It pays to take a more personalised, strategic approach to engage millennials in your team, according to a study.
New research suggests that Australian CEOs do not fully understand the needs of millennials but they do want to hire more of them and engage millennials them over the next three years.*
Clearly, traditional CEOs are worried about not engaging with younger workers. The KPMG study showed it was one of their biggest concerns – 79% of Australian CEOs said they were worried about how millennials’ differing business needs would change the way companies do business.
CEOs need to recognise the importance of engaging with workers. Not only to retain high-performing employees but to also increase productivity.

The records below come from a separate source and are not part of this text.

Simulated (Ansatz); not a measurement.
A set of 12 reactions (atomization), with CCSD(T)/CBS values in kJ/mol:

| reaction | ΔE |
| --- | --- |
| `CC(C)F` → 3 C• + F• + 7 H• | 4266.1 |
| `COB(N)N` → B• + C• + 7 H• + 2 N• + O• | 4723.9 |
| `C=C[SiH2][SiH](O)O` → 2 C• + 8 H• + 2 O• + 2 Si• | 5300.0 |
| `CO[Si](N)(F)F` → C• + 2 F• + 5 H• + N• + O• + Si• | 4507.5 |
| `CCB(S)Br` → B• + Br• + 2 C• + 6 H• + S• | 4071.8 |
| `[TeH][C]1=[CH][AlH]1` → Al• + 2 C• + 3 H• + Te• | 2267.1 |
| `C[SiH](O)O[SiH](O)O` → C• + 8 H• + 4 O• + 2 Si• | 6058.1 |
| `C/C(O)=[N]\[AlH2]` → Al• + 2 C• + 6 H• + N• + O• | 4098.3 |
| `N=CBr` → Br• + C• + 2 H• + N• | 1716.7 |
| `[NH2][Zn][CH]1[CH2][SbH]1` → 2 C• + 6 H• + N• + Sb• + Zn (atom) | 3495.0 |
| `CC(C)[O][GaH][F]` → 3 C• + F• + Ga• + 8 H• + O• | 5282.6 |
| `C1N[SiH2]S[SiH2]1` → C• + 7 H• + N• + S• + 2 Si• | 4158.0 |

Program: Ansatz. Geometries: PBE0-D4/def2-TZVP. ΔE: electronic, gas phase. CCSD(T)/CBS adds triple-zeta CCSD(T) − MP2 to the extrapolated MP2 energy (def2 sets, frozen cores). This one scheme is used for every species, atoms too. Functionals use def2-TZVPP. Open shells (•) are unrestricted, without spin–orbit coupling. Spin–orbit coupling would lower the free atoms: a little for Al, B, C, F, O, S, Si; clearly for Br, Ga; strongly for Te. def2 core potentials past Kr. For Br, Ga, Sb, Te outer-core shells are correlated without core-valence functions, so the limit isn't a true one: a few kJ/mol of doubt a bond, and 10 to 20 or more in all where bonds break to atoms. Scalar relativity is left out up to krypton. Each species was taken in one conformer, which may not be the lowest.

Another study by The Harvard Business Review cited key employee engagement drivers as: lauding high performers; promoting clear understanding of how each employee contributes to overall strategy; nurturing open, regular communication about the senior leadership’s strategy; and ensuring business goals are communicated and understood by the team.
Engaged employees are more likely to deliver great customer service, which drives increased profits and shareholder returns.
Simply throwing more communications at employees does not increase engagement. In fact, it can make employees feel more isolated than ever, since it can indicate that the company doesn’t care about them as individuals. It’s critical for organisations to take a more personalised, strategic approach to increasing engagement.
Here are five tips for CEOs looking to engage with millennials:
1. Walk the talk when it comes to leadership
To engage millennials and have positive, passionate and energetic employees, you must be willing to demonstrate these qualities as a leader.
2. Recognise everybody’s achievements
Recognise the achievements of staff members whose accomplishments may be less visible than those of frontline employees. Team lunches, thank-you cards or post-it notes, and verbally thanking employees are effective ways to recognise and appreciate positive contributions.
3. Ensure employees know the value of their contribution
Millennials who clearly understand the importance of their individual contributions are more likely to feel appreciated by, and engaged with their employer. For example, an employee who prepares equipment for the next shift to use may save time for the next workers and this translates to increased productivity.
4. Reward excellence
Effective work incentives are not always monetary. There are alternative ways to reward staff for great work. It’s important to avoid a one-size-fits-all approach. Create a quarterly awards event that showcases achievements of employees who regularly excel – it can be a fun and motivating way to reward staff, and boost team morale.
5. Make sure employees understand the business and its brand
The more time and energy you invest in making sure members understand the company and its brand, the greater you can engage millennials and the resulting alignment among the team will be. Regular training and communication between management and staff, emphasising the goals and objectives of the business, can help achieve this.